14 October 2021

Hydroponic farming in Ahondo – Nestlé trains 120 women

Encouraging women’s empowerment and diversifying their income-generating activities is the motivation behind this innovative pilot project, set up by ICI and financed by Nestlé. The creation of the project, to promote the hydroponic cultivation of tomatoes, builds on the success and enthusiasm of a number of already existing women’s village savings and loans groups (VSLAs) and brings together 120 women from Ahondo (12km from Taabo) divided into groups of 30 women.

A large 150 m2 greenhouse has been built for the project and two technicians provide training on the technique (which involves growing crops out of the soil using a precise irrigation system) over a three-month period. The women began last month, by learning how to set up a nursery with the help of the trainers. Then, a few weeks later they learnt how to transplant the tomato plants and how to set up the watering system.

The technique is carried out using around 600 buckets slightly perforated and fed through a drip system from the water tower installed on the site and drawing its source from the Bandama River, near the greenhouse. These plants will remain for two months and will allow the participants to improve and deepen their knowledge of the technique. This type of hydroponic farming uses less water and space than traditional agriculture and is designed so that the plants come to maturity quicker, thereby helping to preserve the environment in cocoa-growing areas.

N’guessan Akissi Léa, Koffi Brou Caroline (president of the women of Ahondo) and Koffi Niamké Alida are from different VSLAs and have been previously involved in Dual Nestlé (a community development activity from Nestlé). They shared with us their first impression of this innovative project and the impact it will have on their lives.

“I got involved in this activity to be able to support my husband and follow the children closely, to take care of them. I am proud to be in this programme. I am sure that thanks to this project, my children will succeed tomorrow,” confided N’guessan Akissi Léa, president of Dual Nestlé and mother of five children. This same sentiment was shared by Koffi Brou Caroline, president of the Ahondo women’s group. For her, the choice of the tomato is because it is a “staple yet perishable food”. The ability to generate income for the household and better support the needs of their children, explains the dedication these women are bringing to this new activity.

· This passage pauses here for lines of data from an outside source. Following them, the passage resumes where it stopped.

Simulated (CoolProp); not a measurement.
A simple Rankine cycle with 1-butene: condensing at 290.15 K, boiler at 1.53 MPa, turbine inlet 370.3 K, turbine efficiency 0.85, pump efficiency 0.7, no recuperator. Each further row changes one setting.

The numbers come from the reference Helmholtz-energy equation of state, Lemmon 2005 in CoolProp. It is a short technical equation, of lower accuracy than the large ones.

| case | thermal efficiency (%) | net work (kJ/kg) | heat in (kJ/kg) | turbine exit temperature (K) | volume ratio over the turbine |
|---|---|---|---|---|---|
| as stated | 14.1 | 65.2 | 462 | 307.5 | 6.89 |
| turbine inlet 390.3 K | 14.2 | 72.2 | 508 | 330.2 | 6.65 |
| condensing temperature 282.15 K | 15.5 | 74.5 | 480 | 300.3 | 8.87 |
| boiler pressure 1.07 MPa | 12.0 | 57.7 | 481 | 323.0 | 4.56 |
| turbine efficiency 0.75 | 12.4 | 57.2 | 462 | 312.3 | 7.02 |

Beyond hydroponic cultivation

While it is true that the training focuses on the hydroponic cultivation of tomatoes, the women have decided through their own initiative to make the most of the space they have obtained by growing other products. Lettuce and okra are also being cultivated and women are able to benefit from the technical support of the project technicians for these crops too. Mr. Konan N’Guessan Vincent, in charge of the training, pointed out “the women are motivated, they want this experimental phase to succeed and for the site to be multiplied,” as they are “aware that this plot of land and greenhouse is insufficient for all of them,” he said.

This culture should produce around half a ton of tomatoes. The profits of their sale will allow the women, in addition to the other crops produced, to substantially increase their income. This income can either be reinvested in the expansion of the site, or used to support their families or their children’s education. “I have now learnt how to plant tomatoes. I know that this will pay in the future and help me to take care of my children”, said N’guessan Akissi Léa. The women have already started lining up potential buyers. “We have already started to look for markets. We have had some customers,” said Koffi Brou Caroline, who is eager to see the fruits of their efforts.

The project, which is in its pilot phase, also involves 30 women from the community of Bécédi-Brignan (Adzopé department). In the long term, the project aims to help empower women in cocoa farming communities and reduce child labour by providing additional income to support children’s education.